The most tiresome thing of being a coach is watching fighters hit that wall of fear and choose to walk away from it. It’s heart wrenching to watch from the outside and see it so clear. How do you convey the changes that occur when one walks through the fire without veering?
I was a hot mess in my late teens and early 20’s, but one thing that I clung to was sports and an insane work ethic. At one point, I was a senior in high school taking honors/AP classes, working night shift and playing organized school sports. I chewed a lot of gum to stay awake in class and had dependable workmates that would let me doze in between rounds.
Emotionally and mentally I was chaotic, dramatic, all over the place. Work and sports were my paved path. I couldn’t keep it together on the inside, so I made the outside a constant.
Stalking Wolf said that if we took our knives and camped in Hell for a week alone, we would never be afraid of anything again. He gave us strict instructions about what area we had to stay in and what trails we could use. – The Tracker- The true story of Tom Brown Jr.

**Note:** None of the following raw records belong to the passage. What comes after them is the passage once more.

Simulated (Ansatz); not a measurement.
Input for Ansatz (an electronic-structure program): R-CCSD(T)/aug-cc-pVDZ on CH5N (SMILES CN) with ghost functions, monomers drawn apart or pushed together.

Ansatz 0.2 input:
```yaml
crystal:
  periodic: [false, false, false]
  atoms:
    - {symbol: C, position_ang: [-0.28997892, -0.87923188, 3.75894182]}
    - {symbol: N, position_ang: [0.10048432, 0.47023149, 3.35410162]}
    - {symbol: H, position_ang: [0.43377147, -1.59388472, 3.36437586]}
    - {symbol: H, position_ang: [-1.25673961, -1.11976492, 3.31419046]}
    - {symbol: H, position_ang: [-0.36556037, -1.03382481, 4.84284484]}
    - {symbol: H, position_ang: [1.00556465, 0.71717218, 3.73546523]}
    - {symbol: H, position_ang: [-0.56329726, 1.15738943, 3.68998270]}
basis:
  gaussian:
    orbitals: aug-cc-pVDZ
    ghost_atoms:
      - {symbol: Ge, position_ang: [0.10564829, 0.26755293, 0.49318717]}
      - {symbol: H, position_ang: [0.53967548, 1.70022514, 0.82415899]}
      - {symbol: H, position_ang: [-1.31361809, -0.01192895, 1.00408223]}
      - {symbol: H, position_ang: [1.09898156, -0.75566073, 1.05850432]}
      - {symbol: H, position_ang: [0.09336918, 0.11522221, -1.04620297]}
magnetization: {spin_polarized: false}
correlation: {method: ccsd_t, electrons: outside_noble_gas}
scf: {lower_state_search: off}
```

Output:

Fighters disappear into their heads……they disappear into their own self pity. We all have that tendency…..but boxing and life are cumulative. Nothing stops and if you do, things pass you by. Nature constantly moves. She doesn’t have a bad day, disappear, pull back her wind and hide. She keeps moving. When we stop, when we don’t move through and face our troubles, then we will be out of synch and the work is 50 times harder than it was before. What used to be your solace now becomes a discomfort.
When we retreat and isolate, we cut ourselves off from nature and that is truly impossible. We have no choice but to be linked, each molecule of ourselves is part of world. We are all connected and our isolation is a violent act to the fabric that binds us.
A miraculous thing happened to me at that moment. My fear turned inside out and became maniacal rage. I was still there and I was still scared, but I was too mad for fear to have any effect……..I believe I must have chased it two hundred yards, well into the woods, before I fell down too exhausted to run or punch or stab another time. I stayed on my hands and knees, panting, with my head hanging. I did not care if whatever I was chasing turned and came back on me all teeth and appetite. I did not care. I had spent my rage. I had spent my fear……I confronted it and have not been truly afraid since.
I have come through many experiences and my best lessons were from looking into the lion’s mouth. I am thankful for the courage to feel pain, discomfort, insecurity, joy, success. This ability to feel and keep my balance is what put the walls up in the gym.